Duke scales back Asheville power plant plans, scraps transmission line

Nov 4 - McClatchy-Tribune Content Agency, LLC - Bruce Henderson The Charlotte Observer

 

Duke Energy said Wednesday it will scale back its plans to convert its coal-fired Asheville power plant to natural gas and scrap a hotly-contested 45 mile transmission line.

The announcement is a win for the thousands of mountain residents who had questioned the need for a new 650-megawatt power plant and highly visible power lines running from Campobello, S.C., to southern Buncombe County.

Duke said it will instead build two smaller 280-megawatt gas units and won't need the new transmission line. Duke said it will rebuild transmission lines within existing rights-of-way.

The utility faces growing demand for power at peak times in the Asheville region, where it serves 160,000 customers. Peak demand for electricity soared 30 percent higher in the past two winters than in previous years.

Duke said it will work with customers to reduce peak demand through energy efficiency, voluntary cutbacks during peak times and renewable energy. The company said it will build a utility-scale solar farm at the Asheville plant.

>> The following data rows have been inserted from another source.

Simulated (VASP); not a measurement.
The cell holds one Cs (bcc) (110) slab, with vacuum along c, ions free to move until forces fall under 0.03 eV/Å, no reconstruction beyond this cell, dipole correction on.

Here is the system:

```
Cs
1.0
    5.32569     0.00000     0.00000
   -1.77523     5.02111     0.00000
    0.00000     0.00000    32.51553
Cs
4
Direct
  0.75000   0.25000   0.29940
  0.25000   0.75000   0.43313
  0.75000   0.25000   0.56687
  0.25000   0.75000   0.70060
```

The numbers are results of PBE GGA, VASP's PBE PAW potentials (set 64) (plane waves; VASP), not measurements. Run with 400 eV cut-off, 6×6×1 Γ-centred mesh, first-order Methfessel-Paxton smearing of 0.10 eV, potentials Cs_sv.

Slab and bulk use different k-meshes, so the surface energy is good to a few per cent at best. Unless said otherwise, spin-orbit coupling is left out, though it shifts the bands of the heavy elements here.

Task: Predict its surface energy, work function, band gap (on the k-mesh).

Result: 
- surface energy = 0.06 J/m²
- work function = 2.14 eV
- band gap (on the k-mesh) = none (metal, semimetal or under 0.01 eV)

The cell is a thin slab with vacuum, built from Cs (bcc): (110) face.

"While the previous plan was more robust and scaled for the longer term, the new plan balances the concerns raised by the community and the very real need for more electricity to serve this growing region," Lloyd Yates, Duke's president for the Carolinas, said in a statement.

Duke announced in May that it would replace coal power with natural gas in Asheville. Duke said it would shut down the two coal-fired units by 2020, replacing them with a larger one fueled by natural gas.

The $1.1 billion project would reduce air emissions and increase electricity generation, with cheaper fuel, in a region that has to import energy during peak periods.

By early October, after some 9,000 mostly-hostile public comments had been filed, Duke said it would rethink the project.

"I think Duke just wildly underestimated what the reaction would be," Rep. Chuck McGrady, a Hendersonville Republican, said in late October. "If they thought Henderson County was a rural backwater they were greatly disappointed."

Instead critics in the county, which is a magnet for retired professionals, cranked out detailed analyses that questioned the need for 140-foot transmission towers strung across their mountains.

"We are a tourism-driven industry and they're talking about building towers 15 stories high in little towns that might not have anything more than three stories high," said Joan Walker of Asheville-based MountainTrue, which is among the groups that fought the project.

Opponents also tied Duke's continued use of natural gas to fracking and climate change.